Data name | Data size |
---|---|
EVE_pretrain_cap33M.json | 28 GB |
LLaVA_v1_5_mix665K.json | 983 MB |
EVE_instruct_mix1.8M.json | 2.1 GB |
We introduce publicly available web-scale data, including image-only: SA-1B, OpenImages; and image-text: LAION. We remove noisy text captions and reproduce 33M high-quality descriptions via Emu2 (17B) and LLaVA-1.5 (13B) as EVE-cap33M. We have no specific plan to release pretraining data. You can download and filter images according to our paper's guidelines, utilizing LLaVA-NEXT to generate high-definition image descriptions, which would provide better results.

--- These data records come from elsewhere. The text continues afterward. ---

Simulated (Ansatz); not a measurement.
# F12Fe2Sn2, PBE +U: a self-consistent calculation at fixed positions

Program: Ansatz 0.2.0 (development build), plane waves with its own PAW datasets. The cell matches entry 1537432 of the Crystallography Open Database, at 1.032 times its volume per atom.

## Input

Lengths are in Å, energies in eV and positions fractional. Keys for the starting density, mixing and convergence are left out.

Organize the data as follows in ./playground/data/EVE-Pretrain-33M/
:
data
├── EVE-Pretrain-33M
│ │── eve_pretrain_cap33m.json
│ ├── LAION-Dedump
│ │ ├── images
│ │ │ ├── 000000
│ │ │ ├── 000001
│ │ │ ├── ...
│ ├── Openimages_v6
│ │ ├── images
│ │ │ ├── V6Train1
│ │ │ ├── V6Train2
│ │ │ ├── ...
│ ├── SAM-11M
│ │ ├── images
│ │ │ ├── 000000
│ │ │ ├── 000001
│ │ │ ├── ...
We utilize LLaVA-v1_5-mix665K as SFT data to obtain the standard version of EVE-7B. Besides, we also attempt to enlarge the limitation of maximum resolution only in the SFT stage. To bridge the resolution gap between pre-training and fine-tuning stages, we further involve 1.2M SFT conversation data, including AI2D, Synthdog, DVQA, ChartQA, DocVQA, Vision-Flan, and Bunny-695K to obtain high-resolution version of EVE-7B-HD.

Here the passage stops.